The second and third pillars of Bulgariarn retirement provision are expected to increase eight fold by 2010. While the assets under management will exceed BGN4bn (E2bn), the number of pension fund members will increase slowly, because of the declining population trend.
Currently, the total number of pension fund members’ individual accounts with pension funds is about 2.3m. It is expected to reach 3m by the end of the decade. The ratio of pension fund assets to GDP is 1.5% and is expected to reach 8.5% by 2010. The retirement savings of the population will increase due to the contributions and the relatively high rate of investment return - the average return for 2003 being about 11%.
Statistics show more and more experts are being tempted to concentrate on the growth of the pillars. This is understandable given the unprecedented transformation from PAYG to full funding.
The second pillar was given the necessary legal framework at the beginning of 2000. Participation is compulsory and provides supplementary retirement benefits. Second-pillar pension funds are not employer-based but are employee-related and operate as saving and investment vehicles. They offer fully funded defined contribution retirement schemes with individual capitalisation accounts. They are established and managed by special legal entities (private sector pension companies), which also manage third-pillar pension funds.
The minimum capital requirement for a pension company is BGN5m(E2.5m) allowing for establishment and management of second- and/or third-pillar pension funds. A second pillar pension fund and a pension company are separate legal entities. A pension company may establish and manage only two second-pillar pension funds – one universal and one occupational. There is personal choice of a second-pillar retirement provider. An individual pension fund member has to submit an affiliation application and complete a contract with the pension company chosen.
Two types of second-pillar retirement provision are legally regulated: ‘universal’ – for the working persons born after 31 December 1959, provided they are covered under Chapter One of the Social Security Code/first pillar; and occupational – for workers under first and second labour categories.
The universal second-pillar pension fund assets at the market are BGN93.7m as of 30 September 2003, which is 20.7% of all the second- and third-pillar pension fund assets under management. The universal pension fund members number 1,518,398 or 69.7% of the second- and third-pillar market.
The occupational second-pillar pension fund assets at the market are BGN131.45m as of 30 September 2003, or 28.9% of all the second and third pillar pension fund assets under management. There was a 60.2% increase of the occupational second-pillar assets under management in comparison to 30 September 2002. The occupational pension fund members come to 161,901 or just 7.4% of the combined second and third pillars.

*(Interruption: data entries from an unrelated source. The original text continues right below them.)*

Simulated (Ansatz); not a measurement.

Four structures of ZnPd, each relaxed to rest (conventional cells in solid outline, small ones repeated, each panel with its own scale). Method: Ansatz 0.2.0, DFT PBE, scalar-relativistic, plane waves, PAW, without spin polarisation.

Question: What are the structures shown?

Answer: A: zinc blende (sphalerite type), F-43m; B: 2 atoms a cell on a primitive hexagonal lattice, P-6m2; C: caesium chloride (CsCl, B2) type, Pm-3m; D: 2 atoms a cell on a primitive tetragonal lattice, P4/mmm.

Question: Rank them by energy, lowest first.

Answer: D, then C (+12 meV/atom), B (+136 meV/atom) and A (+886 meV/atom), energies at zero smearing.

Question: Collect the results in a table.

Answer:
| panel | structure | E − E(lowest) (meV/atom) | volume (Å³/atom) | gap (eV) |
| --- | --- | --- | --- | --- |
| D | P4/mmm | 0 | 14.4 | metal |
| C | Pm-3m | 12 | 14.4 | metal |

A third pillar of retirement provision has been in existence since 1994. Participation is voluntary and provides supplementary retirement benefits. Third-pillar pension funds are not employer-based but employee related, and operate as saving and investment vehicles. They offer fully funded defined contribution (DC) retirement schemes with individual capitalisation accounts. They are established and managed by the pension companies mentioned earlier. A third-pillar pension fund and a pension company are separate legal entities. There is a personal choice of a third-pillar retirement provider. An individual pension fund member completes a contract with the chosen pension company.
The third-pillar pension fund assets at the market are BGN228,424m at the end of September 2003, which is just over 50% of all the second- and third-pillar pension fund assets under management. This represents an increase of 34% over the previous year. These voluntary pension fund (VPF) members come 497,161 and make up just over 22% of the marketplace.
The structure of the investment portfolios varies according to which of the three pillars is being considered. The three graphs highlight their differences.
Government bonds have the largest share of pension fund portfolios, with 84.5% being long-term government bonds of more than five-year maturity. Government bonds with a maturity of one to five years constitute 15.1% of pension funds portfolios, whereas those with up to 1 year maturity amount to just 0.4%.
There is a fairly liberal foreign investment regime with regard to second and third-pillar of retirement provision.
A maximum of 15% of second-pillar pension fund assets may be invested abroad in foreign securities. Third-pillar pension funds may invest in foreign securities up to a maximum limit of 20% of their assets.
However, actual pension fund foreign investments are far below the permitted limits, as table 1 shows.
The different limits imposed by national governments on pension fund asset investment abroad, are not the decisive reason for the low number of pension funds implementing international moves.
It could be said that pension companies are dubious about investing abroad because of the international financial market instability and the satisfactory investment return at home.
The average pension fund investment income, allocated by the pension companies to members’ individual accounts for the period 1 January 2003 – 31 December 2003, is 9.9% (VPF), 11.2% (UPF) and 11.0% (OPF). It seems pretty good compared to the average interest rate of 5.4% on BGN deposits with banks and the annual average inflation of 2.3% for 2003.
An individual capitalisation account with a pension fund based on a fully funded DC model follows the individual account holder, ie the pension fund member. Therefore one of the basic reasons for pension companies’ unwillingness to implement international activities is the limited cross-border affiliation. However, there are already a good number of Bulgarian emigrants who work abroad, as well as employees who work for foreign companies in Bulgaria, who receive their pay from abroad. Given the Bulgarian private pension fund performance, it is not surprising that such potential members are interested in keeping their third-pillar retirement savings in the country. The advantages for the Bulgarian financial market are not in doubt. Of course, some further legal incentives would be of much help.
Based on third-pillar members’ demands, pension companies feel that further legislative solutions are needed in two directions: keeping the individual account accumulation in a foreign currency, such as euros and management of individual investment portfolios.
Keeping the individual account accumulation in euros, not just in BGN, will meet the needs of those paying contributions from the Euro-zone as well as those who intend to spend their retirement years in the EU. In view of the Bulgarian accession to the EU in 2007, it is probably just about time the proper solution were found.
Besides members, pension funds are already Euro-oriented. A good indicator is the currency exposure of the pension fund investment portfolio, as table 2 shows.
Unlike the compulsory funds (second-pillar), where the investments in BGN exceed those in euros, voluntary pension funds (third-pillar) show a higher percentage of investments in euros.
DC retirement schemes, where retirement payments are based on the individual account accumulation from contributions paid and investment income earned, have put forward the question about the balance between members’ rights and responsibilities. Unlike PAYG, fully funded second- and third-pillar DC schemes are teaching people that they are predominantly responsible for their own retirement income.